# How do you sketch the graph that satisfies f'(x)>0 when -1<x<3, f'(x)<0 when x<-1 and when x>3, and f(-1)=0, f(3)=4?

Oct 13, 2017

See sample drawing in explanation below. Example curve:
$f \left(x\right) = - {x}^{3} + 3 {x}^{2} + 9 x + 2$

#### Explanation:

Sketching the graph is fairly straightforward once you interpret what each piece of the problem tells you about the shape of the graph.

$f ' \left(x\right) > 0$ when $- 1 < x < 3$

The first derivative tells you whether the graph is increasing ("going upwards") or decreasing ("going downwards"). If $f ' \left(x\right) > 0$ (positive), then the graph is increasing. This statement tells us that from -1 to 3, the function will be increasing in y-values.
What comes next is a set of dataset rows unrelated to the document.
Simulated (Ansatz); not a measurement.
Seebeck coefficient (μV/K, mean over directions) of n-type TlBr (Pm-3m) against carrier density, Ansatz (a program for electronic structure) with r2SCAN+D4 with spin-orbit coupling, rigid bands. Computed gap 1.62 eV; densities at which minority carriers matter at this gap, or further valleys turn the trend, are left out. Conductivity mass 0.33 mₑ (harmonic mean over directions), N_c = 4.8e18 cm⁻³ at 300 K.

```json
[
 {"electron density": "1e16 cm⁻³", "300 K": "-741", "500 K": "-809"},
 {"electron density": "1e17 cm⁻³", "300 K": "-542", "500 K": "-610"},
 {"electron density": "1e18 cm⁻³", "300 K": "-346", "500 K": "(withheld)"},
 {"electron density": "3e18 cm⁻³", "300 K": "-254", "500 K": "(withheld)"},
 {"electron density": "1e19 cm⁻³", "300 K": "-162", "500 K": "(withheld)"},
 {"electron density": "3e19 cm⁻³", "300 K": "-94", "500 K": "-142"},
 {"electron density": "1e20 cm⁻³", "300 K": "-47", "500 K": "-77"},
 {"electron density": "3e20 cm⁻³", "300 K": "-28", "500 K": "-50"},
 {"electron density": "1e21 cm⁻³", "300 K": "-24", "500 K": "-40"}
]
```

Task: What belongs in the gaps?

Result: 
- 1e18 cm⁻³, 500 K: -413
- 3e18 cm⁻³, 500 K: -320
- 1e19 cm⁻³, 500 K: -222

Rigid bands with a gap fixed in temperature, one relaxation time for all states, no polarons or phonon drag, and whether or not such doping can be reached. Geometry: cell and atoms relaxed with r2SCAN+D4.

$f ' \left(x\right) < 0$ when $x < - 1$ and $x > 3$

This statement says that $f ' \left(x\right) < 0$ (negative) both to the left of -1 and to the right of 3. Visually, this means that the left edge of the number line to the left of -1 is going downward in y-values. On the right edge of the number line after 3, it again is falling in y-values.

$f \left(- 1\right) = 0$ and $f \left(3\right) = 4$

This gives us not just two points to draw that the graph goes through, but specifically the two points where the increasing/decreasing intervals change at.

On paper, on the left edge of the paper, draw the graph falling downwards from the upper-left corner of the paper until you hit the point $\left(- 1 , 0\right)$, then curve it back upwards until you hit the point $\left(3 , 4\right)$, after which point make it fall downwards towards the lower-right corner of the paper.

Note: We aren't told anything about the second derivative, so we cannot be sure if the graph sections are concave up or down. We also don't know for sure what $f ' \left(- 1\right)$ and $f ' \left(3\right)$ is (if even defined), so we don't know if the graph smoothly curves through those points or bounces sharply off.

Here's a possible example of what the graph might look like. For additional reading, look below the graph here for an example of how I derived this function for graphing.

graph{-x^3+3x^2+9x+2 [-6, 6, -16, 35]}

Example Function

Let's assume the function is a polynomial for convenience. Since we know that the left edge/tail of the graph points upward, and the right edge/tail of the graph points downward, the degree of the polynomial must be odd. ("End behavior of polynomials")

Further, there are two known critical points for the derivative (-1 and 3), which just so happen to be a minimum and maximum respectively. Thus, we know that $f ' \left(- 1\right)$ and $f ' \left(3\right)$ are either 0 or undefined at those points. We can assume there are no further critical points for argument sake. We can also assume that the derivative is 0 at each for convenience sake.

This implies that -1 and 3 are zeroes of $f ' \left(x\right)$, or put another way , that $\left(x + 1\right)$ and $\left(x - 3\right)$ are factors of $f ' \left(x\right)$. Thus:

$f ' \left(x\right) = A \left(x + 1\right) \left(x - 3\right)$, where $A$ is some non-zero constant.

So:

$f ' \left(x\right) = A \left({x}^{2} - 2 x - 3\right) = A {x}^{2} - 2 A x - 3 A$

However, we're told that $f ' \left(x\right) < 0$ for $x < - 1$. Let's examine $x = - 2$:

$f ' \left(- 2\right) = A {\left(- 2\right)}^{2} - 2 A \left(- 2\right) - 3 A = 4 A + 4 A - 3 A$

$= 5 A < 0 \implies A < 0$

We know that $A < 0$. Continuing:

$f \left(x\right) = \int f ' \left(x\right) \mathrm{dx} = \int \left(A {x}^{2} - 2 A x - 3 A\right) \mathrm{dx}$

$= \frac{A}{3} {x}^{3} - A {x}^{2} - 3 A x + C$ where $C$ is some constant.

Any choice of negative $A$ and any $C$ will define a graph that matches the criteria provided in this problem. I chose $A = - 3$ and $C = 2$ to get $f \left(x\right) = - {x}^{3} + 3 {x}^{2} + 9 x + 2$ for my graph above.